‘I made a mistake,’ the four year old said, very upset with herself, holding the chapati that looked like the map of some strange country.
‘And what will happen if you made a mistake?‘ I asked. ‘Will your little nose grow wings and fly away?’ She burst into giggles.
What is it that makes us believe that mistakes are ‘bad’, that it’s ‘wrong’ to make them?
Yes, we’ve been taught, and admonished, time and again, that not doing the ‘textbook’ thing, veering off a prescribed path, or writing in black ink instead of blue, was ‘wrong’.
And thanks to that, we’ve come to beat ourselves up too - Don’t you keep beating yourself up / start to feel guilty if you yelled at your kid in the heat of the moment? Or put the wrong slide in the PPT? Or mixed the whites with the coloreds? It comes so easily to us.

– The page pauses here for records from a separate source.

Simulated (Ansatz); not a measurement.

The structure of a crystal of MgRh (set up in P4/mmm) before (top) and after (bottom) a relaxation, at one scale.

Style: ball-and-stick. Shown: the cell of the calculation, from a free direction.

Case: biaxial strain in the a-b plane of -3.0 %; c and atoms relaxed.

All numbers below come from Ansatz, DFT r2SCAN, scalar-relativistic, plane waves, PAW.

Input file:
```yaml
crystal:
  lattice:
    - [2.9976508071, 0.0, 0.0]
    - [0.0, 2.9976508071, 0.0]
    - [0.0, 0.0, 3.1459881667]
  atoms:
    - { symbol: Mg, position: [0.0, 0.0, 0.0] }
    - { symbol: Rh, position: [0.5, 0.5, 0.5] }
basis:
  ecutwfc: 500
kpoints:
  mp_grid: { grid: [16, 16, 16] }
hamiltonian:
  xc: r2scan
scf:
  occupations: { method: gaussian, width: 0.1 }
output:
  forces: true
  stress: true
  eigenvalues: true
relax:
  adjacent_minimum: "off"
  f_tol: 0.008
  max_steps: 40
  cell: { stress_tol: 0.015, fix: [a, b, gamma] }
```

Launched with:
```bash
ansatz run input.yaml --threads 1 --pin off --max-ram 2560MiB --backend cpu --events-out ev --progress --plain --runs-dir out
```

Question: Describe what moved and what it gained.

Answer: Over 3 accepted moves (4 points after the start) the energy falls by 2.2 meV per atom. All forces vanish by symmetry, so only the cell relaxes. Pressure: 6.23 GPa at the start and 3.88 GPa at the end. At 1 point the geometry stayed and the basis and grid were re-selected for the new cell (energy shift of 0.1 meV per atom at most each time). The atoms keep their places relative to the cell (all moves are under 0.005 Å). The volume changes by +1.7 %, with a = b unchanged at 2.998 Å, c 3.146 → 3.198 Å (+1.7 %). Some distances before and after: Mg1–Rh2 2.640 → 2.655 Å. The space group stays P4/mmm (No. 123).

But we don’t want our kids to grow up thinking that it’s wrong to make a mistake, do we? So for our own sakes and therefore for our children, let’s say aloud, yes, aloud :).
It’s ok to make a mistake.
Hello, Chris Columbus’ discovery of America was a mistake.
And mistakes are about discovery. Finding the ‘Oh this is a shorter route!’, or ‘Hmm, this color isn’t so bad,’ Or damn, better not to not invite those people the next time’. Making mistakes are part of our everyday existence, and part of living, learning and growing as human beings.
We all make mistakes! Teachers and Presidents. People with super IQs, and loads of experience.
So let’s allow ourselves, and our children to make them . They will learn not to beat themselves up and see it for what it is. ‘A mistake’. A detour. A different way to finding a solution. And in being unafraid of making a mistake, will try harder the next time, and so choose adventure and fun.
If a child is made to feel like a failure, (read that as ‘Why are you making a mistake, you silly child?’/ ‘How can you do that?’, and ‘What is wrong with you?’), she will most likely feel inadequate, and often give up. Or not begin at all. Or just end up making ‘more mistakes’ out of fear. Sad, huh?
So let’s be compassionate, to ourselves, and to our children. To remember that making mistakes do not makes us small, less, or weak, and won’t make any of our body parts disappear. That it’s ok not to know something. That we can’t possibly know everything, or be ‘efficient’, ‘smart’, alert’ all the time –Sure Einstein came up with the Theory of relativity, but d’you think he’d know how to burp a baby.
What making mistakes will do is, let us learn. Give us a chance to make better decisions the Next time armed with knowledge they didn’t have before.
And when we know it’s ok to make one, it’s so much easier to admit it, to let go of the torment of having made it, the embarrassment and guilt.
So encourage mistakes, and funny-looking chapattis, so that they may dare to dream big, and learn from loads of mistakes along the way.
And yes, when your child says her night prayers, maybe add this - ‘And dear lord, thank you for all the mistakes I made today, and the ones I make tomorrow.’ It lets you, and them remember that what you did, and what you do, is ok.
An example conversation: She makes a mistake. What do you say to her? ‘It’s ok sweetheart. Everyone makes mistakes. But let’s see...now. What do you think we can do about it? Is there another way to do this?’ OR ‘What did you learn’ At first – because she’s been conditioned to follow one ‘right’ path, she may not know, or be hesitant. Help her by saying, ‘Ok what if you changed this?)